Optionally individual tuple elements can be named, e.g.,
global xs: tuple<first: uint8, second: string> = (1, "a");
assert xs[0] == xs.first;
assert xs[1] == xs.second;
Containers
Spicy provides data structures for lists
(vector),
and associative containers
(set,
map).
The element types can be inferred automatically, or specified explicitly. All of the following forms are equivalent:
global a1 = vector(1, 2, 3);
global a2 = vector<uint64>(1, 2, 3);
global a3: vector<uint64> = vector(1, 2, 3);
global b1 = set(1, 2, 3);
global b2 = set<uint64>(1, 2, 3);
global b3: set<uint64> = set(1, 2, 3);
global c1 = map("a": 1, "b": 2, "c": 3);
global c2 = map<string, uint64>("a": 1, "b": 2, "c": 3);
global c3: map<string, uint64> = map("a": 1, "b": 2, "c": 3);
All collection types can be iterated.
for (x in vector(1, 2, 3)) {
print x;
}
for (x in set(1, 2, 3)) {
print x;
}
# Map iteration yields a (key, value) `tuple`.

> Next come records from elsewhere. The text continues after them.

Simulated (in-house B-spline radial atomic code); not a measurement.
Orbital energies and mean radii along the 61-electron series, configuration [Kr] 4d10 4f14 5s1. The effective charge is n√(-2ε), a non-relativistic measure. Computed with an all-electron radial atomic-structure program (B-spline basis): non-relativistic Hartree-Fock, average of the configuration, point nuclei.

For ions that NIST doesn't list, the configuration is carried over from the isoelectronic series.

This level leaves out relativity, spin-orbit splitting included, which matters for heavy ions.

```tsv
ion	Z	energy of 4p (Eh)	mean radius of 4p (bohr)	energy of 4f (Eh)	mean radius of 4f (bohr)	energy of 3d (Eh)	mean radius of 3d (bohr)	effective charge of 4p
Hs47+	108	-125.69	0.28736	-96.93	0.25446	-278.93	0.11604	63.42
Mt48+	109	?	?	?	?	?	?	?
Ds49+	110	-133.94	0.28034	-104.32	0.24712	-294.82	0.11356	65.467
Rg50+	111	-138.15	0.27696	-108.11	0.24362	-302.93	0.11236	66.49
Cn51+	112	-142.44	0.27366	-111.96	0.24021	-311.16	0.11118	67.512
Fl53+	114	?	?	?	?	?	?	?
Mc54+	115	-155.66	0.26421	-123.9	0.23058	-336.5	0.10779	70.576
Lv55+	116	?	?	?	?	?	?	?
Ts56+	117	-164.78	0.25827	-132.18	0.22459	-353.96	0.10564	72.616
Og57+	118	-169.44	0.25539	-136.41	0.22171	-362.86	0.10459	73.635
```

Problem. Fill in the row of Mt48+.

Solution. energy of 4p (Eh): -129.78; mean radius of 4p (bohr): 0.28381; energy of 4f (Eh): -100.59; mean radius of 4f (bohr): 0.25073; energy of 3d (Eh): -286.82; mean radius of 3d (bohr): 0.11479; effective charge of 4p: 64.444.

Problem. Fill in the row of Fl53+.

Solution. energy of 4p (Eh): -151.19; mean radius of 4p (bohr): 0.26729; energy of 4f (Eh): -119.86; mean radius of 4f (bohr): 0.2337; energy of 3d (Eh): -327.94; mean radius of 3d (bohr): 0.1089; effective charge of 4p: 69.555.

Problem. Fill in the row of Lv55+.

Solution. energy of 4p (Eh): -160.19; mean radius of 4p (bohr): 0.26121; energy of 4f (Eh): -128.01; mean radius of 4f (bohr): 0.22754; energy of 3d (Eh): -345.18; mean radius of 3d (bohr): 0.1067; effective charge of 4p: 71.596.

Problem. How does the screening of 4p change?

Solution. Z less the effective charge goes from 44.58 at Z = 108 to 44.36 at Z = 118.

for (x in map("a": 1, "b": 2, "c": 1)) {
print x, x[0], x[1];
}
Indexing into collections and iterators is checked at runtime.
Use |..| like in Zeek to obtain the number of elements in a collection, e.g.,
assert |vector(1, 2, 3)| == 3;
To check whether a set or map contains a given key use the in operator.
assert 1 in set(1, 2, 3);
assert "a" in map("a": 1, "b": 2, "c": 1)
User-defined types
Enums and structs are user-defined data types which allow you to give data semantic meaning.
Enums
Enumerations map integer values to a list of labels.
By default enum labels are numbered 0, ...
type X = enum { A, B, C, };
local b: X = X(1); # `X::B`.
assert 1 == cast<uint64>(b);
One can override the default label numbering.
Providing values for either all or no labels tends to lead to more maintainable code. Spicy still allows providing values for only a subset of labels.
type X = enum {
A = 1,
B = 2,
C = 3,
};
By default enum values are initialized with the implicit Undef label.
type X = enum { A, B, C, };
global x: X;
assert x == X::Undef;
If an enum value is constructed from an integer not corresponding to a label, an implicit label corresponding the numeric value is used.
type X = enum { A, B, C, };
global x = X(4711);
assert cast<uint64>(x) == 4711;
print x; # `X::<unknown-4711>`.
Structs
Structs are similar to tuples but mutable.
type X = struct {
a: uint8;
b: bytes;
};
Structs are initialized with Zeek record syntax.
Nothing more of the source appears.